Nov 122012
 

Angist: Halli (bass), Edda (vocals/guitar), Gyða (guitar), Tumi (drums); photo by Jose Carlos Santos

EDITOR’S NOTE: Sometimes great things happen to you when you least expect or deserve it.  Case in point: We have become acquainted over the ether with a Seattle-based writer and NCS reader named Gemma Alexander, who happens to be a fan and student of all things Icelandic. After months of planning, Gemma journeyed to Iceland in late October to see the country, and she timed her visit to coincide with the Iceland Airwaves festival, which includes over 420 bands playing all over Reykjavík for five days, plus 400 more unofficial, off-venue performances.

Though Airwaves may be best known as an indie pop fest, it also includes performances by an impressive array of Icelandic metal bands. Knowing of NCS’ own appreciation for Icelandic metal and the attention we’ve paid to Icelandic bands this year, Gemma offered to arrange interviews with several of them, and today we’re privileged to give you the first of those — Gemma’s interview of three of the four members of Angist, a very talented band we’ve featured previously at this site.

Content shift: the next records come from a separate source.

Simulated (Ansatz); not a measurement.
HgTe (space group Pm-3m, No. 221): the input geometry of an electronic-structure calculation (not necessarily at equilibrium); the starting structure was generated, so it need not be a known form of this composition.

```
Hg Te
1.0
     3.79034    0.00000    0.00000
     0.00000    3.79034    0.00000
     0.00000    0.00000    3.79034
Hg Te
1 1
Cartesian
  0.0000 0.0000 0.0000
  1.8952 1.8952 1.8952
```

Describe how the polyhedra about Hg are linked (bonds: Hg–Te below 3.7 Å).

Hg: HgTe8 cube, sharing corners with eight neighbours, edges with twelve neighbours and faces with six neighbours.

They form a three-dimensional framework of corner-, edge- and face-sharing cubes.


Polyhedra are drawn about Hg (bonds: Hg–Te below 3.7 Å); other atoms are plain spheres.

Gemma has also been blogging about her entire Icelandic vacation — which is still in progress. I’ve been reading her travelogue on a daily basis since it began, and it’s immensely entertaining. Not only is the subject matter fascinating, but Gemma is a superb writer. Do yourself a favor and check it out HERE. And now, here’s Gemma’s interview with Angist — with music at the end.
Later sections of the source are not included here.